NUMA, memory binding and how swap can dilute your locality

On the hwloc-devel mailing list Jeff Sqyres from Cisco posted a message saying:

Someone just made a fairly disturbing statement to me in an Open MPI bug ticket: if you bind some memory to a particular NUMA node, and that memory later gets paged out, then it loses its memory binding information — meaning that it can effectively get paged back in at any physical location. Possibly even on a different NUMA node.

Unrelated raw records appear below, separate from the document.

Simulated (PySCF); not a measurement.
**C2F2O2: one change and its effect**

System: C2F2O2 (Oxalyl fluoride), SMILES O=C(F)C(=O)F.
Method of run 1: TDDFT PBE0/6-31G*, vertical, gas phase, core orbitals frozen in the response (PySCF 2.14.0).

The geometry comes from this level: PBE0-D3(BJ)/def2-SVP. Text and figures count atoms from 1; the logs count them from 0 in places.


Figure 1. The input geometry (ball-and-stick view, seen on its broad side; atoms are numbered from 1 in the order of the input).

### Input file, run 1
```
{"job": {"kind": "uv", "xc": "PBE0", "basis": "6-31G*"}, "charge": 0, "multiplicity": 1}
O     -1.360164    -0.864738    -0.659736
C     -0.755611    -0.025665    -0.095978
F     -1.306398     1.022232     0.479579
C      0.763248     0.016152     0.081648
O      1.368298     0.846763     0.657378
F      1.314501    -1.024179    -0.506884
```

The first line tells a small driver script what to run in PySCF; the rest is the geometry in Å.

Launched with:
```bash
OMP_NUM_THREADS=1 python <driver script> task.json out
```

Now this sparked off an interesting thread on the issue, with the best explanation for it being provided by David Singleton from ANU/NCI:

Unless it has changed very recently, Linux swapin_readahead is the main culprit in messing with NUMA locality on that platform. Faulting a single page causes 8 or 16 or whatever contiguous pages to be read from swap. An arbitrary contiguous range of pages in swap may not even come from the same process far less the same NUMA node. My understanding is that since there is no NUMA info with the swap entry, the only policy that can be applied to is that of the faulting vma in the faulting process. The faulted page will have the desired NUMA placement but possibly not the rest. So swapping mixes different process’ NUMA policies leading to a “NUMA diffusion process”.

So when your page gets swapped back in it will drag in a heap of pages that may have nothing to do with it and hence their pages may be misplaced. Or worse still, your page could be one of the bunch dragged back in when a process on a different NUMA node swaps something back in. This will dilute the locality of the pages. Not fun!